Quick answer. The Bazi engine takes one input — your exact birth moment — and computes the Year, Month, Day, and Hour pillars, each holding one of ten Heavenly Stems (天干) and one of twelve Earthly Branches (地支). From those eight characters it derives your Day Master (日主), the hidden stems lurking in each branch, the Ten Gods relationships, and the timing of the Luck Pillars (大运) that govern each decade. The astronomy is exact; the interpretation is the practitioner's craft.
The Eight Characters — Bā Zì
Bazi literally means eight characters. The system takes your birth moment and renders it as a 4×2 grid: four time pillars (Year, Month, Day, Hour) and two characters per pillar (one Heavenly Stem, one Earthly Branch). The characters are chosen from the same sexagenary cycle (六十甲子) the Chinese calendar has used for over three thousand years.
The full grid for someone born on, say, 15 June 1990 at 14:30 in Shanghai might look like this:
| Pillar | Stem (天干) | Branch (地支) | Element of stem |
|---|---|---|---|
| Year | 庚 Gēng | 午 Wǔ | Yang Metal |
| Month | 壬 Rén | 午 Wǔ | Yang Water |
| Day | 丁 Dīng | 未 Wèi | Yin Fire ← Day Master |
| Hour | 丁 Dīng | 未 Wèi | Yin Fire |
That single grid encodes more information than it looks. The Day stem (here 丁 Yin Fire) becomes the Day Master — the chart's I, the reference point against which everything else is measured. The branches each carry hidden stems. The relationships between the eight characters and the Day Master become the Ten Gods. The pillars themselves are sequenced into Luck Pillars that move through the decades of the life. The engine derives all of this from one input: a moment in time at a place on Earth.

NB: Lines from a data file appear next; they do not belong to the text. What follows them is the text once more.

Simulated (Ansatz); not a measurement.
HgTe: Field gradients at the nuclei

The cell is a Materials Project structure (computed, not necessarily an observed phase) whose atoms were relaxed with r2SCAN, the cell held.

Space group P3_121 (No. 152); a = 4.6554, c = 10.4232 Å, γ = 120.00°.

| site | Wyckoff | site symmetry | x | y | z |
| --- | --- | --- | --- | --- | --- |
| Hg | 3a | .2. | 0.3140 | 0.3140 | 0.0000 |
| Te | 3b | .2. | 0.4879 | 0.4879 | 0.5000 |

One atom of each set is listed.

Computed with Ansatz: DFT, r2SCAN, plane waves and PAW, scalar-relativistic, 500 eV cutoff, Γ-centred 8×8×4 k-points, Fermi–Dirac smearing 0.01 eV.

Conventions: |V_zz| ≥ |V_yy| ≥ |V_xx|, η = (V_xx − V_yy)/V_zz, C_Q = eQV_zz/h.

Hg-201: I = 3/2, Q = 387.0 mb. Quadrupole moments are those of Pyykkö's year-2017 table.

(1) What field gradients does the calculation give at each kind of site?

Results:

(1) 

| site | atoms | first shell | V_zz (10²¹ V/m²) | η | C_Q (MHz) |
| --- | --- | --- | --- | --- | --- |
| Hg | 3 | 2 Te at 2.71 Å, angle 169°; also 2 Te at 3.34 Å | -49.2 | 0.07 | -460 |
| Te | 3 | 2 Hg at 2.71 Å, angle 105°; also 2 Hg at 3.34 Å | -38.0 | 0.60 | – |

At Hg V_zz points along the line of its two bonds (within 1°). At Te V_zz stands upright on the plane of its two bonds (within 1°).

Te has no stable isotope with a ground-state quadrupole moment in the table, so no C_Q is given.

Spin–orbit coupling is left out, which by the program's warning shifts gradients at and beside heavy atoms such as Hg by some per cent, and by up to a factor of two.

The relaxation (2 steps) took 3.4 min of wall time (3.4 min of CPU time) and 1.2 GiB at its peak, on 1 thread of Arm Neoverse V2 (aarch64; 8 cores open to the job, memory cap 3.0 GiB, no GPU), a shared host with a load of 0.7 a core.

Solar Terms — Why Calendar Months Don't Apply
The first thing a working Bazi practitioner has to internalise: the Bazi calendar does not use the Gregorian month, the lunar month, or the solar year boundary you might expect. It uses the 24 solar terms (二十四节气) — twenty-four points in the Sun's apparent path along the ecliptic, each fifteen degrees apart.
These solar terms anchor everything. The Bazi year does not begin on January 1 or even on the lunar new year. It begins at Lichun (立春), the start of spring, which falls on or near February 4 each year — the moment the Sun reaches 315° celestial longitude. Similarly, the Bazi month does not begin on the first of any calendar month; it begins at one of the twelve "section-starting" solar terms (节, jié), each of which marks the Sun crossing a 30° boundary.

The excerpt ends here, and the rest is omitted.